Ignatian spirituality often focuses on being attentive to the nature of our own desires, especially in discernment. Ignatius discovered that following God’s will is not a question of repressing our desires but rather of getting to know better what we really want. Our deepest desires sometimes are not what we initially think them to be. For example, many college students begin with a concern to earn good grades, to prepare to get a job, and to be accepted by their peers. There is nothing wrong with any of those desires, but over time Jesuit universities ask their students to consider their desires more deeply: About what subjects are they passionate? What sorts of activities enliven them? Where do they feel called to be more generous in relationship? Often this means trying out different majors or shifting friendships, and imagining themselves in different vocations or lines of work. Here the invitation is like that of Jesus to the apostles: “Come and see” (John 1:39).
At any age, this process of delving more deeply into our desires continues. The deepening of desire also characterizes our prayerful relationships with God. Over time, I have found that my desire to engage in talk with God, or in active and imaginative prayer, has softened although not disappeared. More and more often, I desire simply to “be with” God. Like spending time with a spouse or long-time friend, sometimes just being in one another’s presence is enough. Remarkably, in these times of mutual presence, other kinds of gifts unfold, and we are invited to plunge even more deeply into our desires for love, for communion and connection, and for God—who is both the object and the source of our very deepest desires.
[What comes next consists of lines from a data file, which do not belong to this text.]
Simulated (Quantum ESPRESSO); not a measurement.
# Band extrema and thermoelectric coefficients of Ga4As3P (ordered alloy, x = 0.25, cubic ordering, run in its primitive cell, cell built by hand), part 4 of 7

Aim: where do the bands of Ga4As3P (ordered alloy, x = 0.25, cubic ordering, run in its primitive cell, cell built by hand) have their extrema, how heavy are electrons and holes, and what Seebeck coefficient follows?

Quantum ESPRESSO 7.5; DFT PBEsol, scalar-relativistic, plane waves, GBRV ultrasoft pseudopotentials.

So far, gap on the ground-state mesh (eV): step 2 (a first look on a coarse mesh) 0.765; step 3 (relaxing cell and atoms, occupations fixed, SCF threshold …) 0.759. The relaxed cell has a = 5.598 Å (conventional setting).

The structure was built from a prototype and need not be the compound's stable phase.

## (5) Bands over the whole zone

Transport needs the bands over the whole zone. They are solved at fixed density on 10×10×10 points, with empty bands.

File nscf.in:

I find that a useful image to describe the deepening of desire in prayer is wading into the ocean. Near the shoreline, the waves are plentiful, and their activity and energy is engaging—and sometimes overwhelming! As one walks further in, however, the waves become gentler. Eventually the depth requires us to stop walking and swim, allowing the water’s power—instead of only our own—to carry us. As we all experienced when we first learned to swim, there is an act of deep trust in surrendering ourselves to the water and letting its buoyancy sustain and carry us. In our prayerful surrender to God, too, we find a letting go of “self” and letting God carry us. In all this, God also opens us to be more present and deeply connected to others in the larger human family, and to the wider cosmos. Love of God and love of others are interconnected.
God invites us: “Come and see.” And then: “Go deeper.”